Canada’s Immigration Minister, Marc Miller, has announced a strategic plan to reduce the proportion of temporary residents in the country from 6.2% to 5% over the next few years. This decision comes in response to concerns over Canada’s ability to provide housing and essential services, such as primary health care, to the rapidly growing population driven by temporary residents.

Setting Targets for Temporary Residents

Starting this fall, Canada will publish targets for the number of temporary residents it aims to welcome. The country currently hosts almost 2.5 million temporary residents, including asylum seekers, refugees, international students, and people on work permits.

Improving Planning and Providing Pathways to Permanent Residency

Minister Miller emphasized the need for better planning and announced plans to increase the number of draws to provide temporary residents with a route to permanent residency. He also highlighted the importance of discussions with provinces to address the availability of accommodation for workers. Needless to say, experts have voiced these concerns to the government for years, and it now seems that shifting political winds are motivating the government to react.

Reducing the Proportion of Temporary Foreign Workers

Employment Minister Randy Boissonnault announced plans to reduce the proportion of temporary foreign workers that businesses can hire from 30% to 20%, except in certain sectors such as agriculture. He urged employers to make greater efforts to hire from the existing pool of talent in the country, including Canadians and refugees, before applying to hire a foreign worker. Forcing Canadian employers to consider asylum seekers for skilled job positions will prove challenging. Although it’s an altruistic thought, barriers such as limited English proficiency can stop employers from hiring them. I expect Canadian businesses will push back against the new requirement to consider refugee claimants for advertised LMIA job positions.

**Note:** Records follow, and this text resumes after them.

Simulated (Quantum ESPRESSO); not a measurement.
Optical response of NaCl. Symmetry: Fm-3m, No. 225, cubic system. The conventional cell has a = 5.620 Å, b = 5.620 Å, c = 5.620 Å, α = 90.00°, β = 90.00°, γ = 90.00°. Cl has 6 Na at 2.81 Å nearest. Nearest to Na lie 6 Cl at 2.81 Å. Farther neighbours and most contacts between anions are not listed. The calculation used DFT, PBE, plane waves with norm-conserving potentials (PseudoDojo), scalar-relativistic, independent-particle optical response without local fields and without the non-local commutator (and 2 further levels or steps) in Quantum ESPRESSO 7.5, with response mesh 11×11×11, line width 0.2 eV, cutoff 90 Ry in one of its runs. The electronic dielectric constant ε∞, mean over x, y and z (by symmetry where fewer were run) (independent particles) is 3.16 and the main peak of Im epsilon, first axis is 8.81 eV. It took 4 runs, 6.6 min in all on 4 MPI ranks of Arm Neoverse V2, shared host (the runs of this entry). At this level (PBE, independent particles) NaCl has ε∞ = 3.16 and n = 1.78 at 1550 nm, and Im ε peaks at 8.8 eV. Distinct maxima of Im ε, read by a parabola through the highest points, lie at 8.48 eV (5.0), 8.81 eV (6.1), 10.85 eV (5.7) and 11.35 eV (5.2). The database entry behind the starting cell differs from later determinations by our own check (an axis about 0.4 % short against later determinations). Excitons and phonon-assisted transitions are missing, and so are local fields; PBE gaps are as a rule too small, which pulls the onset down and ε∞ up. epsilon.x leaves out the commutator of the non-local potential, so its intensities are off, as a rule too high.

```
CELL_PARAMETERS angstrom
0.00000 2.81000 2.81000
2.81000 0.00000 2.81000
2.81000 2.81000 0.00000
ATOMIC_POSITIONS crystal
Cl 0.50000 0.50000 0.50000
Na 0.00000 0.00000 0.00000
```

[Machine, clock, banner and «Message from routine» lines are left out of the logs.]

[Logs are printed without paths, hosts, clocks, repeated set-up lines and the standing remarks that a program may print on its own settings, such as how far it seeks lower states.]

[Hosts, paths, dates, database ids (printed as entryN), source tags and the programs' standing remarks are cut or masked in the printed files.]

Balancing Economic Growth with Sustainable Immigration

Canada’s population has been growing more quickly than other G7 countries, with migration accounting for most of the increase. While high immigration has been touted as an economic stimulant to counter an aging society and fill jobs, the government has finally recognized the need to balance this with the availability of services and housing. Minister Miller will announce further details in the fall.